It appears a campaign for Water Safety New Zealand has developed an international following, with a popular Instagram account and some fans even etching it into their skin.
FCB’s 'Swim Reaper' campaign was unleashed on Instagram in February last year, when the agency conceptualised the grim reaper into a cloaked swimmer, who reaps people for their dumb decisions in the water.
Called 'Swim Reaper', the character encourages people to pursue perilous acts in the water, before sending them to their deathbed.
Those grim themes have taken off with the Instagram having over 200,000 followers. The campaign also received a gong in the Social Marketing and Public Service Category for at the Effie Awards last year.
And now, it's emerged into the category of fan art, which is generally known for attempts at flattery commonly reserved for movie stars and recording artists.
The 'Swim Reaper' recently appeared in a few rather unusual contexts; one being Japan’s Tinder platform and another, on the bodies of fans who want to ink ‘the reapy one’ on their bodies.

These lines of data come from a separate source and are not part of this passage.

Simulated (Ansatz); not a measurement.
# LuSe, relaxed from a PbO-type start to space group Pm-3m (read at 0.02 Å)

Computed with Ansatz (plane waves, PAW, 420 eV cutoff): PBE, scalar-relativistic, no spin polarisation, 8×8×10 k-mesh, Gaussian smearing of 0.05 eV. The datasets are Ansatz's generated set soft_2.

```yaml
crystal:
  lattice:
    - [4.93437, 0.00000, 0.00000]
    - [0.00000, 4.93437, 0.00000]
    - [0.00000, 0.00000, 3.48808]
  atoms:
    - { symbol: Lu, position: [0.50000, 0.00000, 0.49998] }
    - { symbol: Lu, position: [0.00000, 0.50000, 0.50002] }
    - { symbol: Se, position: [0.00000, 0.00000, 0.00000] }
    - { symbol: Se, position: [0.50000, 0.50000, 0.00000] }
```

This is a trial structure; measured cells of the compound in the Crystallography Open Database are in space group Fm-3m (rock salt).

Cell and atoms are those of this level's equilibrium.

It appears people enjoy the dark and punitive themes of water safety - that or a few individuals spent the night on a bit of wet newspaper.
But, has the untoward and quite phenomenal coverage of a sociopathic reaper, actually made its mark in the water?
According to a release provided by FCB in February 2017, following the campaign's first summer, there was a 20 percent year-on-year drop in total drownings, as well as zero drownings in the target demographic over the busy summer period.
However, given that drowning numbers are impacted by a multitude of issues (not least the weather and ocean conditions), it’s worth noting that the campaign alone cannot be credited for this change.